ABC Riverina reports six candidates have emerged for Liberal preselection in Riverina, which looms as an open three-way contest with the retirement of Nationals member for Kay Hull. They are Wagga city councillor Julie Elphick, Tumut’s deputy mayor John Larter, marketing manager Karla McCormack, teacher Paul McCormack, entrepreneur Charles Morton and company director Andrew Negline.
Andrew Eales of the Ballarat Courier reports Ballarat councillor Des Hudson has withdrawn from Labor preselection for the state seat of Ballarat West, to be vacated at the next election by Karen Overington. The preselection is likely to be fought out by welfare worker Sharon Knight and another councillor Cheryl Bromfield.
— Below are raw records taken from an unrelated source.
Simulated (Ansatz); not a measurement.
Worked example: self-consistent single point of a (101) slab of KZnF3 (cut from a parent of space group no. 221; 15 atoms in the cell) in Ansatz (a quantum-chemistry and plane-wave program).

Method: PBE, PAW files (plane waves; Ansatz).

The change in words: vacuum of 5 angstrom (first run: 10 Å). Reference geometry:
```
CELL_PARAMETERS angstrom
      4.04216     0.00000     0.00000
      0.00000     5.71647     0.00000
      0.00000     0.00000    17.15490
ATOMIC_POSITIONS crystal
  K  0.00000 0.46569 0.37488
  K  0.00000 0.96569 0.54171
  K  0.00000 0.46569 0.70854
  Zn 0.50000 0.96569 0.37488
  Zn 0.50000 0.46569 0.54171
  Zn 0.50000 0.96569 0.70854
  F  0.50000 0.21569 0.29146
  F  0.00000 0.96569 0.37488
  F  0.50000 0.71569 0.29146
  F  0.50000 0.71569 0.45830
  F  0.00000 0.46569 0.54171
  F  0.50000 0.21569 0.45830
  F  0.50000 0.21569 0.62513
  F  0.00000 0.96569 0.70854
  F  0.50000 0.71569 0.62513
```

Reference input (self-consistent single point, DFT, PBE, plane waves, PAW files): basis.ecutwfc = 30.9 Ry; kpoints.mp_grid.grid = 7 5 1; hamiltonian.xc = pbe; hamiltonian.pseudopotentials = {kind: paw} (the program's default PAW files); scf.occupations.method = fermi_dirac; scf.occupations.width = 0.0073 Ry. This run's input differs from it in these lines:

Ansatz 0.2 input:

Pointy-headed electoral law and administration stuff:
The Joint Standing Committee on Electoral Matters has released the report from its inquiry into the Lindsay pamphlet scandal. The inquiry has brought to light this charming effort which appeared during the 2004 campaign for Greenway, when Labor’s Muslim candidate Ed Husic was defeated by the Liberals’ Louise Markus. The Lindsay pamphlet can be viewed here. The report recommends increasing fines and tightening provisions requiring authorisation of electoral advertisements and notices, to make it more difficult for people to claim that they did not know that a pamphlet was not authorised. A dissenting report by
Bob Brown complains that the issue is not authorisation, but the latitude the laws allow for false and misleading material so long as it is not in relation to the casting of the vote. The Greens propose an amendment to the Electoral and Referendum Amendment (Close of Rolls and Other Measures) Bill currently before the Senate that will extend the law to matter inaccurate of misleading to a material extent. The main points of this bill are to establish a seven-day gap between the issue of the writs and the closure of the electoral rolls and remove the requirement that those casting provisional votes provide identification, which reverse Howard government measures and remain opposed by the Coalition. Three other measures have bipartisan support: allowing pre-poll votes cast within the division to be treated as ordinary rather than declaration votes, and thus to be counted on election night; allowing enrolment changes to be made online or at AEC offices other than in the voter’s home division; and preventing party registered officers from lodging multiple candidate nominations, which allowed the Christian Democratic Party to effortlessly field nine candidates at the Bradfield by-election.
Mark Davis of the Sydney Morning Herald reported a few weeks back that the federal government’s plans for political donations laws, which are still to be made public, might be referred to a parliamentary committee if bipartisan agreement cannot be reached, which would end the already fading prospect of them taking effect before the coming election. Cabinet is believed to have settled on a proposal that would impose limits on the size of donations to political parties by companies, unions and individuals, and curtail campaign spending by interest groups, while increasing public funding for parties. Negotiations with the Liberals were interrupted by the leadership change late last year.
Via Democratic Audit, the Australian National Audit Office’s report into the Australian Electoral Commission’s preparedness and conduct of the 2007 election complains of a deteriorating enrolment rate: By December 2009 it was estimated that just under 1.4 million eligible electors were not enrolled to vote… In addition, the number of enrolment forms being processed by the AEC has been falling since 2001–02 and, for 2008–09, and was at the lowest level since 1996–97.